The Elm City is one of dozens of cities across America that say they will continue to be a so-called "Sanctuary City," a city that has policies in place to protect immigrants from prosecution for being undocumented.
"No one should fear, as long as they're law-abiding, and they contribute to their communities, should feel afraid," said Mayor Harp.
Trump has vowed, for the time being, to deport only undocumented immigrants who have committed crimes, but other immigrants are wary -- though more so of immigration officials than of Trump.
"Many times they're knocking on doors and waiting at train stations for people, who can be mothers, who can be children," said Tashi Sanchez-Llaury, of CT Students for a Dream. "They've gone to schools."
And, if Trump were to target New Haven, for deportations?
"If he picks a handful of cities and we are one of them, I've said to my corporation counsel be ready to sue," said Harp.
Jonathan Wharton, the chairman of the New Haven Republican Town Committee, said, "Immigration is a federal responsibility and we stand with our federal government."
But Harp is standing strong: "We are not going to take this lying down," she said.
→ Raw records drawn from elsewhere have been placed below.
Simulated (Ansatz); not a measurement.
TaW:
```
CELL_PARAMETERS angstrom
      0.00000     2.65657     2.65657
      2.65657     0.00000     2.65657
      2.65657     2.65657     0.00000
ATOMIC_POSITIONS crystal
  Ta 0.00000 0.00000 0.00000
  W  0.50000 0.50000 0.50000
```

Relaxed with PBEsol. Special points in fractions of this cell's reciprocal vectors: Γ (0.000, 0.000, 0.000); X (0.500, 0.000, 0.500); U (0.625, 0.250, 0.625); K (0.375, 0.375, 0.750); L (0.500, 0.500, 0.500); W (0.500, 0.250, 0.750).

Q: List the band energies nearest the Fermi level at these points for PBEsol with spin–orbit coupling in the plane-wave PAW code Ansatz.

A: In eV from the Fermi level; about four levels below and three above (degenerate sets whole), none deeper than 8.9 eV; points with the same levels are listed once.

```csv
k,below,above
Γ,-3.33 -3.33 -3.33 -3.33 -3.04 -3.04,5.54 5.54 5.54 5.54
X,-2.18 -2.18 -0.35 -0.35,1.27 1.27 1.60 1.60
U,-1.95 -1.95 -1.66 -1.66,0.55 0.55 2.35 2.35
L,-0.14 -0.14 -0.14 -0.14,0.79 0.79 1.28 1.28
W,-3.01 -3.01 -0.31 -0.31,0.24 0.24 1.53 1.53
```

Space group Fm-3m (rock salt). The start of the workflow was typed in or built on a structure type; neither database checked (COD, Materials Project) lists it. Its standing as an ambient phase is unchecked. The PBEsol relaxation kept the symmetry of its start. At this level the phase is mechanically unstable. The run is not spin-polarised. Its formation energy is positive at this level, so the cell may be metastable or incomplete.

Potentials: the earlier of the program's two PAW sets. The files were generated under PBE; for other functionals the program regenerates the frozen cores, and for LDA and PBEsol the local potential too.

But, she said she's heartened by Trump's softened stance on deportations and is hoping he also works with lawmakers to improve the immigration process "so that it is easier for people who want to be documented citizens, who lived here peacefully for decades, to actually become citizens."
She says many folks don't apply for citizenship because it's cost prohibitive at up to $1,000 per person.
Sanctuary cities do not require their police to contact immigration officials with the immigration status of anyone they come in contact with.